With the data (LZO) living in that bucket, running my EMR runner:

E, [2018-09-26T21:14:42.121423 #4374] ERROR – : No run folders in [s3://piv-stream-data-prod-bucket/] found

I am running:
[ec2-user@ip-172-31-8-153 ~]$ ./snowplow-emr-etl-runner run -c emr.yaml -r resolver.json -t targets -d -f shred

targets has correct redshift config, and relevant emr:

enriched:
        good: s3://piv-stream-data-prod-bucket/       # e.g. s3://my-out-bucket/enriched/good
        bad: s3://piv-stream-data-prod-bucket-bad/        # e.g. s3://my-out-bucket/enriched/bad
        errors: # Leave blank unless :continue_on_unexpected_error: set to true below
        archive: # Where to archive enriched events to, e.g. s3://my-archive-bucket/enriched
        stream: s3://piv-stream-data-prod-bucket # stream bucket
      shredded:
        good: s3://piv-prod-shredded-good       # e.g. s3://my-out-bucket/shredded/good
        bad: s3://piv-prod-shredded-bad        # e.g. s3://my-out-bucket/shredded/bad
        errors: # Leave blank unless :continue_on_unexpected_error: set to true below
        archive: # Where to archive shredded events to, e.g. s3://my-archive-bucket/shredded

There is clearly compressed s3 loaded data in that bucket, what am I doing wrong?

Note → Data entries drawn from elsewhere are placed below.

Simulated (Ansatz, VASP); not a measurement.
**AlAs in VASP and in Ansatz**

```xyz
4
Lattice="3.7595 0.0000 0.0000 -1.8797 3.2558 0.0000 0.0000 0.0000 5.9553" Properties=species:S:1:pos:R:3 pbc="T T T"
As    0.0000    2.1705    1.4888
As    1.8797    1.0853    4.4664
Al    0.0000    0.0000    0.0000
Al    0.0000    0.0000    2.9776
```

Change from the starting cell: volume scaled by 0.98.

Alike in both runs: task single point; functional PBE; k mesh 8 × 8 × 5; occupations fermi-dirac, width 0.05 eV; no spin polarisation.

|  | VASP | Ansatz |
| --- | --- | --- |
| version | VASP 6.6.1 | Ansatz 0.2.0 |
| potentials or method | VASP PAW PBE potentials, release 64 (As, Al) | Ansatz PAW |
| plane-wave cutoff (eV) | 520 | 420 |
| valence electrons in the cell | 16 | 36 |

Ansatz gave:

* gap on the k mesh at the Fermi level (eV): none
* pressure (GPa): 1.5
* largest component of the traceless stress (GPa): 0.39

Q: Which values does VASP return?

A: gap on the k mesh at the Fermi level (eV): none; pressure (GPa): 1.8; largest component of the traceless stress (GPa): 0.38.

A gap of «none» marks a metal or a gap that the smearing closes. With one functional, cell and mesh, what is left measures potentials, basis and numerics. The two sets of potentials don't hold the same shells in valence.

Having trouble with the EMR loader consuming in stream mode
#5

@dbuscaglia, your enriched:stream and enriched:good is the same which is wrong. Since you are running EmrEtlRunner in Stream Enrich mode the enriched:good bucket would be your staging bucket that is the first step is to move files from enriched:stream to enriched:good. Since they are the same it seems to confuse the app. See this diagram to understand the workflow: https://github.com/snowplow/snowplow/wiki/Batch-pipeline-steps#dataflow-diagram-for-stream-enrich-mode.


#6

@ihor I had seen that, and now:

      enriched:
        good: s3://piv-data-out-bucket/good/
        archive: s3//piv-data-archive/enriched
        stream: s3://piv-stream-data-prod-bucket/good/ # stream bucket
      shredded:
        good: s3://piv-data-out-bucket/shredded/good       # e.g. s3://my-out-bucket/shredded/good
        bad: s3://piv-data-out-bucket/shredded/bad        # e.g. s3://my-out-bucket/shredded/bad
        errors:
        archive: s3://piv-data-archive/shredded

I am still getting “No run folder found.” Even with the data living in the stream location:


#7

I do understand the steps the ETL runner is doing: its moving data from s3 to HDFS which hadoop and spark are pulling from, where it can start to shred and run the RDB loader


#8

@dbuscaglia, by using -f shred you telling EmrEtlRunner to start from step 2 on the diagram I pointed earlier. Thus, essentially you are trying to shred data skipping the staging step. The staging step creates run folder. This explains the error.


#9

@ihor ack, I had read (probably bad R102 documentation) it was necessary to force the skip of the staging and enrichment steps. You have been a tremendous help, it is working now.

I owe you a beer. If you’re ever in SF, holler!


#10

@ihor is there a way to keep the EMR cluster up to avoid the provisioning boostrapping option? So far I only see the running of jobs on a new provision


#11

@dbuscaglia, sure you can have EMR cluster running permanently and add the tasks to be executed on it at whatever pace you require. However, you cannot do that with EmrEtlRunner. To make it work you would have to use Dataflow Runner.


#12

Awesome, that is production ready?


#13

Yes, we use it internally.